A Balsall Common woman is taking her own experience with grief into the workplace following an increased demand for fostering mental wellbeing among employees.
Tracey McAtamney, who was herself widowed at a young age, runs the Surviving Bereavement Foundation as well as a growing number of bereavement cafes across south Warwickshire and the West Midlands.
A qualified grief recovery specialist, her new Let’s Talk Bereavement series of presentations are tailored to the requirements of businesses and include question and answer sessions and signposting packs to take away.
Tracey established Surviving Bereavement in 2019 in memory of her late husband Tony. She was left widowed with two sons at just 38, when he suddenly collapsed and died in his hotel room while on a golfing holiday in Spain.
She was no stranger to grief even at an early age, after losing her father in an accident when she was just seven – the same age at which her youngest son Oliver lost his father.
She said: “I always begin my presentations with ‘nobody just decides to make their life all about bereavement.’ My life plan changed forever on 28th June 2004, one telephone call in the middle of the night to tell me my husband was dead – and that is really where my grief journey begins!
“The impact of bereavement in the workplace is huge and, actually, as a Grief Recovery Specialist we are taught that grief is not just linked to death, it can be any major change or loss of control in a person’s life. One in two people in employment experience a significant loss; this could be death of a loved one, death of a pet, divorce, loss of a job, loss of home or health and can subsequently experience grief of an intensity which impairs their ability to work and puts them at risk of related physical and mental health conditions.

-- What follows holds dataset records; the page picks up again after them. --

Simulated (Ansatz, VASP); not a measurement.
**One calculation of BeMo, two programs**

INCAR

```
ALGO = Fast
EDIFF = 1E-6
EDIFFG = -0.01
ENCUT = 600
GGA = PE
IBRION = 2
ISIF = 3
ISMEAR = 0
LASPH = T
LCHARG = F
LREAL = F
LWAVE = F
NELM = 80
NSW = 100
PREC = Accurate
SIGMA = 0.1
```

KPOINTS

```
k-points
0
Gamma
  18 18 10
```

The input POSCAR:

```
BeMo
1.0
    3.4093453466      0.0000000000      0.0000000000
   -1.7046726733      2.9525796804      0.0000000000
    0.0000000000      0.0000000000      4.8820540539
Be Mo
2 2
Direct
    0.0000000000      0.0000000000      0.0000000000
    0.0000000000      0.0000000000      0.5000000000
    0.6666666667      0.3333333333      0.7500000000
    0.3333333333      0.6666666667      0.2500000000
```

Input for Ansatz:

“Many managers and employers would welcome help on how to support bereaved employees thus maintaining staff morale, making staff feel valued and reducing absenteeism. Creating a companionate culture within the workplace is needed more than ever for mental health support with waiting lists for counselling at an all-time high.”
The Surviving Bereavement Foundation exists to offer legal and financial advice as well as practical help, all the things, says Tracey, that were not available to her. The charity also provides bespoke Memory Boxes – hand-delivered by Tracey – which are available for grieving children and young adults, and typically contain items such as forget-me-not seeds, a personalised book and letter, journal, cuddle bears and other age-relevant items.
Michelle Evans, from DENSO, an automotive engineering centre in Coventry, said of Tracey’s recent presentation: “Her unique perspective and heartbreaking story made Tracey the ideal person to discuss coping strategies with our teams.
“Many of our colleagues are professional engineers with a very pragmatic and highly technical outlook on life. But, almost to a person, Tracey’s presentation really struck a chord with them. Some experienced bereavement recently, others a long time ago, but her experience and stoicism makes that journey a little more bearable.”
She added: “We recognise that bereavement and loss can occur to any one of us, at any time, and can manifest itself in many different ways.
“As part of our monthly initiatives, we introduce colleagues to multiple avenues of support and invite guest speakers, motivational coaches or trainers to talk to our teams. We feel that having this programme in place offers an important lever for our colleagues to have the support they need within the Company and more broadly in their outside lives.”
Tracey has published a book about her own journey called Hidden Strength and was last year named a Platinum Champion as part of the national Jubilee Awards to celebrate her dedication to volunteering.
She added: “People must think why do this now, talk about bereavement and loss, the answer is simple, I can now tell people from my own experience that there is ALWAYS light at the end of what seems like the darkest tunnel. When your whole life has been turned upside down and for me, the lives of my children.
“Loss of their dad wasn’t something I could protect them from. The realisation that I had lost my husband, best friend, father of my children and our business, our way of life, had gone forever.
“The physical pain at that time was indescribable, the constant feeling of sickness, disbelief and, for a time, a struggle to even breath. But this physical pain does ease and you are able to smile again and enjoy life with the knowledge that you will never forget that special person.”